Possibly only one kite.
The test debris could be launched from a second cubesat or be real.
Britain pays for its light houses by charging ‘light dues’ on all ships that dock in British ports. The due is charged by the tonne of cargo.
https://www.gov.uk/government/speeches/light-dues-2017-to-2018
Debris dues could be charged on all launches. A small organisation with an international committee could collect the dues and pay the firms that clear the debris. Both the USA and Russia would have to be members.
If the original idea passes the giggle test, a cubesat would be an ideal test bed. Launched as a secondary from Vandenburg, it could deploy a kite and make multiple attempts on real debris to create data for proof of concept.
Closing velocities approaching 16 km/s would be expected to vaporize the portion of a light sail hitting a target. But how many targets would be broken up rather than just slowed? Also, what about minute debris too small to track?
The idea I keep coming back to is a satellite shaped somewhat like a large dumbbell. Electric charge would be split between the 2 ends, at least one end magnetically shielded to reduce pickup of charge from ambient plasma. The resulting electric field would pull (weakly) on passing conductors and dielectrics, throwing debris into other orbits. in LEO the new orbit would have a chance of a lower apogee, intersecting the atmosphere.

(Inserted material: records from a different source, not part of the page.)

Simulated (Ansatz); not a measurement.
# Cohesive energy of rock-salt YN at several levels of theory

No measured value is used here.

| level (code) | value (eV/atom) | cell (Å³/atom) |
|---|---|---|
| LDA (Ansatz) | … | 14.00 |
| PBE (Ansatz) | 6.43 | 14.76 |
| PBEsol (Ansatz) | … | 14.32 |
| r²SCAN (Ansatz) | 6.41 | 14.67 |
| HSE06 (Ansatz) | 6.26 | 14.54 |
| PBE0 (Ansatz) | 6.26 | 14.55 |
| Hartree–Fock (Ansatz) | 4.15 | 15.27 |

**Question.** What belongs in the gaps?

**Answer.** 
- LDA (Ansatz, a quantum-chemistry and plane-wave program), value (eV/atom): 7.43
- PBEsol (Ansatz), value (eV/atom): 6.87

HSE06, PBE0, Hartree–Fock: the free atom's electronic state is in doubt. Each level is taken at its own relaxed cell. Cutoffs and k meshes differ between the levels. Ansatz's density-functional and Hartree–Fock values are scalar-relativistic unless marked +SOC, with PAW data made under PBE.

I don’t know about debris that would be broken up. That would be learned during some modeling and test missions. I think the ones that break up would also be slowed down as well, though that would need verification before much effort is spent on the system.
The minute debris too small to track by existing systems would require better detection on board, or it would be ignored as too small to do serious damage. Assuming some effort is to be spent cleaning up LEO, decisions would have to be made about minimum sizes to be addressed. It seems possible that the tiny ones could be hit directly with the laser instead of the kite impact. Milligram paint chips are in a different category from kilogram tank fragments.
I don’t see how your weak electric pull would work considering sub-millisecond time the debris would be in range of the field.
As I understand it, you wouldn’t want to simply shine a laser on a satellite because it might disintegrate randomly, or worse, explode due to residual propellants. For that same reason, you don’t want to smack it with any projectile.
I think it would be best to deploy inflatable micro-sats with a glue head. The glue head latches onto the satellite, the inflatable structure is deployed. It is reflective.
A laser shines on the inflatable structure and drags the orbit down over time.
Should be safe.
I was thinking more about the scads of small stuff out there than a complete satellite. For that I would think a deorbit tether might be more effective.
Thinking about this led me to find this (old expired) patent:
https://www.google.com/patents/US4033524
“There is disclosed a method of controlling, inter alia, earth orbiting satellites and vehicles by cold plasma injection control in the magnetosphere and thereby influencing the space medium through which the satellite travels. The injection of cold plasma changes the atmospheric drag on the satellite as it traverses the earth’s magnetosphere.”
I don’t think this would work in LEO, but at higher altitudes significant perturbations to the plasma in the magnetosphere could be possible with (perhaps surprisingly) small releases of gas.
So, similar to what Dr Greene and the Space Environment Research Centre are planning?
“I don’t see how your weak electric pull would work considering sub-millisecond time the debris would be in range of the field.”
I expect I’m thinking of a much larger scale electric dipole than you are.
PeterH,
If your dipole were to be sized at a kilometer and oriented correctly, it would have something less than a tenth of a second to operate on the debris at orbital closing velocities. I must be missing your intent.
Say you fired an ABM or boost assisted artillery shell along a trajectory which intersects directly in front of the orbital path of an LEO satellite. The satellite collides with the shell or the ABM. The ABM or boost assisted artillery shell would be traveling at much less than orbital speed when struck by the satellite. It would be as if the satellite hit a brick wall. Do the various satellite pieces loose velocity or gain velocity? If they loose enough velocity, wouldn’t the pieces fall from orbit?
If you could control all the pieces it would work. It might be a problem if you couldn’t and the break up caused the problem that was to be solved by shrapneling the satellite into scattered orbits. It might work if the shell deployed a blanket like catcher to absorb velocity from all the components at once, though it would be a white knuckle mission until it was proven .
You could eject a material like bb’s in front of the satellite’s flight path.
If you want a material interceptor to de-orbit a dead satellite, a puff of gas may be a good option to avoid more debris.
How much delta-v is needed to deorbit a LEO satellite?
For the puff of gas, a balloon might be used to control the expansion of the puff. A bit of gas unrestricted would go to vacuum very rapidly making timing a crucial mater.
I was using 100 m/s for the lower debris. It would take more with increased altitude with some calculations getting involved. My understanding is that 500 m/s at apogee would lower the perigee into the atmosphere for most debris of interest. Obviously not toward GEO.